March 7, 2023 // World News
CRS Rice Bowl 2023 — A Journey to Three Countries
BALTIMORE — Since 1975, CRS Rice Bowl, the brightly colored cardboard almsgiving box that is a familiar annual Lenten sight in parishes across the country, has invited Catholics to pray, fast, and give in solidarity with the world’s poor.
This year, the CRS Rice Bowl Stories of Hope take us to Honduras, Kenya, and the Philippines, where we’ll learn how people are overcoming the causes of hunger and adapting to climate change. As you journey with us during Lent, remember that through prayer, God invites us to slow down in the silence and look for Him around us — in nature and in people who need us most. Our fasting is an act of solidarity with people who are hungry — and it helps us feel a small part of what they are living day by day. It is in this spirit that our almsgiving is an act of love for God and neighbor. Through giving, there is no limit to what we can achieve together to serve people impacted by climate.
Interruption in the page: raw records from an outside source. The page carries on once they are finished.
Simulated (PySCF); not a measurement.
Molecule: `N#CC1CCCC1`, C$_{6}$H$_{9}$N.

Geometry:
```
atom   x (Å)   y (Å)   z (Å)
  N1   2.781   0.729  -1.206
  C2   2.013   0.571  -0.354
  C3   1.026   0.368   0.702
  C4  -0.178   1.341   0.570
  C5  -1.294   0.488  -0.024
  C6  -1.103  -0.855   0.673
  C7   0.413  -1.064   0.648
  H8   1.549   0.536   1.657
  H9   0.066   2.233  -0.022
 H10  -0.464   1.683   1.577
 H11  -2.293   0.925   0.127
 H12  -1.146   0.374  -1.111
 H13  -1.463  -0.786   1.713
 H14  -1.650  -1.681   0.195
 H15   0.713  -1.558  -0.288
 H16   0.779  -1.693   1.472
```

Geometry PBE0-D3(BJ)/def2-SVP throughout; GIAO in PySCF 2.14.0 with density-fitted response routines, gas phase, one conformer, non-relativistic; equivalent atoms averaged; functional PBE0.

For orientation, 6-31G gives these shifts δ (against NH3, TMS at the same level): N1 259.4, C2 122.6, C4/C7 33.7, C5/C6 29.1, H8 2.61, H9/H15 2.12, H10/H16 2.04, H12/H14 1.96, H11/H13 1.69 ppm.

A Story of Hope from Honduras
Rony lives with his wife Reina and their two sons, Emilson, age 14, and Maynor, age 9, about two hours from Tegucigalpa, the capital of Honduras.
Like many children in Latin America, Emilson loves to play soccer. And when his parents asked him about his future, he didn’t hesitate to say he wanted to become a professional soccer player.
“We have to make an effort,” Reina told Rony. “I know that with God’s help, everything can be done.”
So, despite the distance and the expenses involved, Rony took a leap of faith and enrolled Emilson in a soccer academy in Tegucigalpa.
Rony is a farmer who grows corn, beans, and bananas. But it’s hard to get good harvests working in the Dry Corridor — an area impacted by high temperatures and lack of rain. Droughts have become more frequent and storms stronger. “Nowadays, we don’t know when winter starts or when it ends,” explains Rony.
Determined to support Emilson’s dream, Rony participated in a Catholic Relief Services project, which helped him repair an old reservoir and install a low-cost irrigation system with pipes and hoses that uses very little water to grow his crops. He also learned to let the harvest residue rot — instead of burning the land — because the residue becomes the soil’s fertilizer.
Thanks to the watering system and his new skills, Rony can harvest his crops even if it doesn’t rain. His produce and income are now enough to feed his family, pay the soccer academy’s fees, and help people in his community.
Today, Rony has even become an advocate for caring for the environment. And he feels it is his responsibility that others do too.
“I have learned a lot about how to take care of, value, and protect the natural resources that the Lord has given us, such as water,” he says. “That’s the best way to guarantee the lives of our families and the animals.”